So what does it mean? According to Ullman’s telling, data science, as it’s popularly understood, encompasses a range of disciplines, including statistics, mathematics, machine learning, artificial intelligence, data mining, knowledge discovery, domain experience, and of course, computer science and database systems research, which is Ullman’s area of expertise.
But what elements are necessary, and in what amounts, for one to lay claim to doing “data science,” or for one to claim to be a “data scientist,” for that matter? There is some debate as to the proper elements and ratios, which are commonly communicated through the graphical vehicle known as the Venn diagram.
“It turns out that every field has its own definition of data science,” Ullman said, “and it’s one that magnifies the importance of their own field, and it can be represented by a Venn diagram.”
Before sharing his own Venn diagram on the elements needed in data science, Ullman took one of them to task, specifically the popular data science Venn diagram created by Drew Conway (which you can see at the top of this article). You have probably seen Conway’s Venn diagram, with three overlapping circles representing hacking skills, math and statistics knowledge, and substantive expertise (it is the first result when you Google “data science Venn diagram.”
“The reason I focus on this one is that, several times I’ve listened to statisticians presenting this very diagram as the true definition of data science,” Ullman said. “What’s wrong with it? Well, it turns out everything is wrong with it.”
Ullman listed several objections, starting with Conway’s use of the term “substantive expertise.” Ullman’s preference is for domain knowledge. But this was just a mere quibble, as Ullman was just getting started.
“Here’s the thing that really drives me nuts,” he continued. “Computer science is not just writing code. We have very many models, abstractions, algorithms–all of which make the solution of data science problems possible. A little respect would have been in order.”
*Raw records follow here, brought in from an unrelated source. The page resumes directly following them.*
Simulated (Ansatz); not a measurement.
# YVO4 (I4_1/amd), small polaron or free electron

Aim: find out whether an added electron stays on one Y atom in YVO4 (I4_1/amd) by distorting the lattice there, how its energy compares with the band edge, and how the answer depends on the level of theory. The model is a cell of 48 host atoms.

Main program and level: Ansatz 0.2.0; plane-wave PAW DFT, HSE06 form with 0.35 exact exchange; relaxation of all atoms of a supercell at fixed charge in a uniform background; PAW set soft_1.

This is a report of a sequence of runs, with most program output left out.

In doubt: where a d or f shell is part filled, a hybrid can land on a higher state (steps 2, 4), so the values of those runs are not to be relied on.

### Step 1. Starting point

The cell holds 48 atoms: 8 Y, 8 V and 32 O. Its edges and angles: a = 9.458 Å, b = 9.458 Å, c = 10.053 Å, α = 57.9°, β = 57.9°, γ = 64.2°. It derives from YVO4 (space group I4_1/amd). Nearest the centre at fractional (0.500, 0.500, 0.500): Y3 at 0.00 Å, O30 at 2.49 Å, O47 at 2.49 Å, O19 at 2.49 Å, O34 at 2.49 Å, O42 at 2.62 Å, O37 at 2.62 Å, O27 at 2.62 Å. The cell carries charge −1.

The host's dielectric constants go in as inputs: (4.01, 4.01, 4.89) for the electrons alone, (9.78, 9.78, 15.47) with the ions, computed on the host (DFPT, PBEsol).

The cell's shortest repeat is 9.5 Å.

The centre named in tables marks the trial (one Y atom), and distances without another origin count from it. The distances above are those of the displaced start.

Ullman also objected to the region where “hacking skills” and “substantive expertise” intersect, which Conway calls a “danger zone.”
“Conway calls a computer scientist trying to help some domain scientist a danger, if they do not function under the wise guidance of a statistician,” Ullman said. “I’m going to argue that most achievements of data science really fallen in this category, with this portion of the Venn diagram.
While one gets the distinct impression that Ullman is not overly impressed with statisticians (or at least how they view their importance to the field of data science), he also does not want to dismiss them entirely.
“Their achievements have been many, and the tools they created have important uses in data science and computer science in general,” he said. “Many statisticians are beginning to get interested in computer science problems, and are able to make important contributions.”
For example, Ullman credited one of his Stanford colleagues, a statistician, with introducing him to a powerful data reduction technique called locality sensitive hashing. “He was able to show me something that speeds up one of the important algorithm in that field called min-hashing, by a lot,” Ullman said. “I should have been able to see it before myself. But I didn’t. He did.”
Ullman was also critical of the intersection between math and statistics knowledge and substantive expertise in Conways’ Venn diagram. “Here’s what Conway calls traditional research. Supplied statistics to a problem without writing any code,” Ullman said. “I don’t know whose tradition that is, but I hope it’s not yours. All that does is provide amusement for the statistician or the mathematician, and it doesn’t provide a solution to anything.”
Ditto for machine learning as the intersection of hacking and math/statistics. “Is machine learning really something that doesn’t apply to any domain?” Ullman asked. “Well, there have been some great achievements by people looking at the methodology in machine learning rather than applying it. I think that the reason everybody wants to engage in machine learning these days is because it’s so useful in solving problems in a variety of domains.”
After dissembling Conway’s Venn diagram, Ullman provided his own.
“There is computer science and there are scientific domains we’d like them to affect, and somewhere in the middle is data science,” he said. “Now, machine learning is a branch of data science. It is used for a lot of work that stirred the application domains, but it also has uses in purely internal matters of computer science, often in applications that are called artificial intelligence, rather than machine learning.”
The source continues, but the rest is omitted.